Friday, January 21, 2011

Re: reading as a tool against hegemony OR Rereading as a tool against hegemony

It is dreadfully difficult for the fish to see the ocean in which they swim. That is one of the strengths of any hegemonic system. It is difficult for those living within it to realize that they are, indeed, living "within" a construct when so much of what they see seems natural, right and normal.

One of best ways to demonstrate hegemony induced blindness is to read a book one first read several decades ago. [I would suggest watching a television show or a movie but changes in production value can make it difficult to see past the technological changes to issues of social construction.] One finds upon rereading the book that apparently an evil genie crept into the text during the intervening years to change everything from language to plot details to aspects of characterization. "How could I have missed that!" one cries.

One missed it the first time for the same reason that fish do not notice the water--because it was such an automatic and unquestioned part of the universe in which one lived that it barely impinged on one's consciousness. One missed it because the reader and the author shared the same prejudices, understandings and stereotypes.

And as you put down the book or come to the last frame of the movie perhaps you should take a moment to wonder about all of the other things one had taken for granted or not noticed.

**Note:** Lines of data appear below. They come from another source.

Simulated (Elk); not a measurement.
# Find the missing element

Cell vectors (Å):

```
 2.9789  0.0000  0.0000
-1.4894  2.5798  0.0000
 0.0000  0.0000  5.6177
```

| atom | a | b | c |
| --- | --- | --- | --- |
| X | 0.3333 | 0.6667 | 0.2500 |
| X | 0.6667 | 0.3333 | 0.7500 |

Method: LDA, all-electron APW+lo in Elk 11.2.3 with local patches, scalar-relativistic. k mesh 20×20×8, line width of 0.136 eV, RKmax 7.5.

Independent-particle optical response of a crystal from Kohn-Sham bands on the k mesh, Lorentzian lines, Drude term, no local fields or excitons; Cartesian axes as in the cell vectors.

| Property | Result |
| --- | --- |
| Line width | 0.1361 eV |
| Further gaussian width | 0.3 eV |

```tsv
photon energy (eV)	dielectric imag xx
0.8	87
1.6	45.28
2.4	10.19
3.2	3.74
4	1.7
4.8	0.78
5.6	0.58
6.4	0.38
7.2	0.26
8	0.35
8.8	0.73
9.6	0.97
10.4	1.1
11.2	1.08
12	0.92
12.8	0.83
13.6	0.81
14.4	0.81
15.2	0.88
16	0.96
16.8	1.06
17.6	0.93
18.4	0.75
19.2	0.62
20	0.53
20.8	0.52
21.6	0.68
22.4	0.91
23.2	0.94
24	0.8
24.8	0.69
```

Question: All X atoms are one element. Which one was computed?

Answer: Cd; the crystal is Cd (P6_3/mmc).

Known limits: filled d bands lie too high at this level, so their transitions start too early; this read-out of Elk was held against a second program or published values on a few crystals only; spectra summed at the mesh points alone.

Thursday, January 20, 2011

The invisibility of misogyngy

While this article Maybe Jared Loughner Was a Bigot, After All in Slate magazine supports my argument that Loughner's attack on Giffords was motivated, at least in part, by misogyny it also serves as an example of the invisibility of misogyny. 

Look again at the headline. Loughner, the reader is told, is a bigot. Yes, misogynists are bigots. They are a particular type of bigot. If most of someone's writing is about Jewish conspiracies to take over the world we call them anti-Semitic. If a writer's output is dominated by claims about the 'yellow menace' we call them racist. Yet when a man publicly argues that women should not be allowed to hold positions of authority Slate calls him a bigot.

Tom Scocca, the author of the Slate piece, makes the argument that The New York Times article buries and obscures the importance of Loughner's atttitude towards women.
These bits of information appear in the 17th and 90th paragraphs of the Times story, a story dedicated to the thesis that the facts surrounding Loughner are "a curlicue of contradictory moments open to broad interpretation."
Scocca's argument that The New York Times was ignoring the importance of Loughner's misogyny was partially buried by the Slate editorial decision as to the appropriate headline for the story.

If Scocca himself had been a woman this treatment of his piece would have been even more ironic but I suspect that if Scocca had been a woman her editors would not have taken her argument seriously enough to publish it.

Thursday, January 13, 2011

How to win arguments on the Internet

Did you know that there is a really simple way to always win arguments on the Internet? Really it is very simple. I can explain how to do it in one sentence. Declare yourself the winner and don't read any responses.

If you have lots of time there are some variations on this simple tactic.

One is to write a really, really, really, really long post with little or no formatting. This will make it difficult to read. If someone responds to one of the points in your post but not to all of them counter by speaking only to the point they didn't address. Ignore anything else they said.

Another useful variation is to refer so vaguely to those you are "arguing against" that any response to your statement can be parried by saying "that wasn't the person/point I was writing about."

There you have it. You will never lose an argument again.

Monday, January 10, 2011

Running to stay in the same spot

Today I had one of those moments when I realized that I had been running very hard just to not lose ground. If you had told me several decades ago  that the gains women had made in the United States could easily slip away I would have accused you of having excessive levels of cynicism. Today I fear I would have to agree.

Today women have less access to reproductive services than they did a decade ago. Legislation aimed at protecting women is being repealed. Institutions designed to service women are underfunded. More disturbing is the perception among many that "since feminism has served its purpose" feminists should fade away.

Is it wrong to feel that one should not have to fight the same battle year after year?